1. This is an appeal by special leave from the judgment dated 28 June, 1972 of the High Court of Andhra Pradesh.
2. The only question for consideration is whether the Government was right in confirming the respondent as senior to the appellant.
3. The appellant was appointed by promotion as Assistant Secretary on 1 June, 1956 in the Law Department. He was confirmed in the post of Assistant Secretary on 11 October, 1957. He was temporarily promoted as a Deputy Secretary in the Law Department on 10th July, 1961. His probation was declared on 23 July, 1962. Then he went to serve in the Law Commission as Deputy Secretary.
4. The respondent Naidu was appointed as District Munsif in the State Judicial Service on 16 February, 1956. On 27 Jane, 1960 he was appointed as Under Secretary in the Law Department. With the concurrence of the High Court, he was temporarily appointed on 10 July, 1961 as Deputy Secretary in the Law Department.
5. On 1 April, 1963, a substantive vacancy in the category of Deputy Secretary arose. The Government on i October, 1966 confirmed the respondent as a Deputy Secretary with effect from 1 April, 1963.
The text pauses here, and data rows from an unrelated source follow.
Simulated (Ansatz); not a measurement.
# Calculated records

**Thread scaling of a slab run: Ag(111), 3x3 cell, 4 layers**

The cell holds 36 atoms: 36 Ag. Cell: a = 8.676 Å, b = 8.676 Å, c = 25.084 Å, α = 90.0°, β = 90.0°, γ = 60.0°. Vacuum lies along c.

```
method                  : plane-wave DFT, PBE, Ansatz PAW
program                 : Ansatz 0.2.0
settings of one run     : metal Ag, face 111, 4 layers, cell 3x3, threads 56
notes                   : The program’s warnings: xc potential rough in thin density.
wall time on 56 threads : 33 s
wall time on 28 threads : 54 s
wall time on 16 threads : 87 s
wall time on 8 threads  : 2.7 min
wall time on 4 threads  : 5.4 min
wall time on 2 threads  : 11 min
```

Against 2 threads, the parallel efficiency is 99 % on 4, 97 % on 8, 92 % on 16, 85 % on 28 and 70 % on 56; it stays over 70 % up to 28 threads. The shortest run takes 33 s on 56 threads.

6. The post of a Deputy Secretary under Rule 2 of the Andhra Pradesh State Legal Service Rules (hereinafter referred to as the Rules) is a post in Glass III in that Service. Rules 2 and 3 of the Rules enumerate four classes of officers in the State Legal Service. Glass I is for Secretary to Government, Law Department, and Legal Remembrancer of Legal Affairs Class II consists of Draftsman 10 Government, Law Department. Class III consists of Deputy Secretary to Government, Law Department. Class IV consists of Assistant Secretary to Government, Law Department.
7. The appointment to Class III under the Rules shall be by promotion from among the Officers in Class IV or by recruitment by transfer of a full member or an approved probationer in the State Judicial Service in the post of Subordinate judge or District Munsif. The appointment to Glass III is subject to two provisos. One is that an Assistant Secretary should ordinarily have put in a service for a period of not less than five years in that post for promotion as a Deputy Secretary. The other is that a member of the State Judicial Service so appointed as Deputy Secretary shall not, by reason of such appointment, cease to be a member of the service from which he was appointed, nor shall such appointment confer on him by any claim for substantive appointment to Class III or to appointment thereto in any subsequent acting or temporary vacancy.
8. In answering the question as to whether the Government was right in confirming the respondent as senior to the appellant it is necessary to find as to whether the respondent was appointed as Deputy Secretary on 10 July, 1961 by promotion from Class IV or by transfer of a full member or an approved probationer in the State Judicial Service. The respondent was a district Munsif in the State Judicial Service On 10 July, 1961 when the respondent was appointed as Deputy Secretary in Class III he did not cease to be a member of the State Judicial Service in the category of District Munsif. He was then serving in the Law Department as an Under Secretary with a lien on his post in the State Judicial Service. He could not have been promoted from Class IV to Class III because as an Under Secretary he had not completed five years service in the Law Department. The order appointing the respondent Naidu does not specifically mention whether he was promoted or whether he was appointed by transfer. According to the Rules he could not have been promoted. The other mode of appointment was by transfer. The trial Court held that the appointment of the respondent was by promotion. The High Court rightly set aside that finding and held that the appointment of the respondent was by transfer.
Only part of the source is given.